We all always know what to do, don’t we?
Indeed, we are seemingly the most self-assured society that history has ever seen. And yet, again, why then are things getting worse? What then of all this emptiness in what are lives so filled with all we could ever hope to have? Why does everything feel cheaper now that everyone’s making more money? Why does everyone seem lonelier even though we’re carrying around friends in our pockets? Why do so many look homelier when we have so many drugs and pills and procedures that apparently produce perfection in minutes?
Why does everyone seem homesick for a place in which hope is if hope is truly nothing more than our having something more?
For that’s what it seems that all of every life has become all but certain of.
That hope is a means to an end which ends only when we’ve finally found whatever we’d hoped to have. Hope is anymore nothing more than our wanting something more. Don’t even care what it is. We just want it. Because someone else has it or some celebrity said we need it or we just like the shine of it.
Again, skinny and sleek.
Such is this way of life we live in the streets of what is already a ghost town. Not that’s the world’s emptied out as there are seemingly more people here than ever before. No, rather simply because it seems that all of us have nothing to do with anyone else. Just yesterday I saw a clip of a guy talking about ordering a coffee I think it was using some screened machine as the workers of the joint just stood behind it waiting to fill the orders.
No conversations. No communication. No interaction.
Just here, take your drink and go.
It’s all we know.
Because all of life has become about this idea that we’re better off left alone so that we can each give all we have unto a life of plans and phones and phone plans proving then our best friends as they have all the calendars and reminders and conversations and pictures that we’ve taken to prove we were here with something still we have to do.
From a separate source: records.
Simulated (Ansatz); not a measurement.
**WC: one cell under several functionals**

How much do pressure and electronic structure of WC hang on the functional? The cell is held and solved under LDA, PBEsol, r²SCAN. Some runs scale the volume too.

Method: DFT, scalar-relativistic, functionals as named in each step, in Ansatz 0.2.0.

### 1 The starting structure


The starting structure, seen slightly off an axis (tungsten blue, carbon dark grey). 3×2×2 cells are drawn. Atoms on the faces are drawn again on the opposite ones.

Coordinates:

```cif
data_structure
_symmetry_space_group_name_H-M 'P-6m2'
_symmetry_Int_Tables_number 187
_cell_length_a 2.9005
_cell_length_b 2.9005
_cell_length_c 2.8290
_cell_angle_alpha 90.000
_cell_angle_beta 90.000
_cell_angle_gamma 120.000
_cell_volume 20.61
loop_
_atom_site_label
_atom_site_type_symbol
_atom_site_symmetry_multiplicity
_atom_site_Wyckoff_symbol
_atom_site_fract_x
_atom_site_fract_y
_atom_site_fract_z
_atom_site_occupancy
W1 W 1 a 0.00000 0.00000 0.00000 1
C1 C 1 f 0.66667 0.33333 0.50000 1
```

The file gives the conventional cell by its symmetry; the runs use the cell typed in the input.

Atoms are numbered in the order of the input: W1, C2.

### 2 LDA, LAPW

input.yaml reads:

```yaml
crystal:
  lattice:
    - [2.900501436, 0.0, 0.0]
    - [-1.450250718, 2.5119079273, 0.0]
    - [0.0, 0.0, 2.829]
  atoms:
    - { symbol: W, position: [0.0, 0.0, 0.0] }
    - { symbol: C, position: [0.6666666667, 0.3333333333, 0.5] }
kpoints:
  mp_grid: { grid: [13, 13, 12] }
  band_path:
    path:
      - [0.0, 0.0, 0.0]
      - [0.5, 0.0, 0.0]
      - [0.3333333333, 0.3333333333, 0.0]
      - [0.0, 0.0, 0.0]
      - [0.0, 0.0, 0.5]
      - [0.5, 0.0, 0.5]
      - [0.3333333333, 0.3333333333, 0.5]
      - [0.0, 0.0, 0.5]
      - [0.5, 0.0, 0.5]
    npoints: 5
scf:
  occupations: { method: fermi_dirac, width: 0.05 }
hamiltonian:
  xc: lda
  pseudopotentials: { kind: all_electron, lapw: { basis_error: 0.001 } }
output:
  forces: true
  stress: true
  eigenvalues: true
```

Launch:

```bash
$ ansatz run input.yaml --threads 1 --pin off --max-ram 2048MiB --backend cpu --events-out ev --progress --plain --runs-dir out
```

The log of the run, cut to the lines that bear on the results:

Rushing about heaping up is in every truth everything we know to do.
Problem is that it ain’t even wealth anymore. Again, we don’t even seem to care what it is, we just want more of it. We go to the store just because we’re bored and end up buying things that our already packed pantry cannot possibly contend with trying to contain. We hop online and fill our carts with all our hearts have come to crave, find some coupons to help us save and set the shipping to arrive the very next day. We buy our food through only drive-thrus, scurrying past the windows with nothing more than a thank you (on a good day).
We reach out to loved ones only when we need something.
Treat God only the same if not even worse.
Because we think it works. We think this works. We think this way of life is working out plenty alright just because our own personal plenty continues swelling unto the point in which we can’t see anyone else anymore as our only thoughts always go to making sure we bought that thing that we had in our cart before the price increased because the sale went off.
We’re a people of stuff. Again, don’t even really seem to ever care what but just know we need it because we want it and can’t anymore seem to keep the two separate. Much like how we’ve all managed to come upon this common approach to all of life in which all there is is separate. Didn’t use to be like this. Wasn’t much of anything like whatever this is.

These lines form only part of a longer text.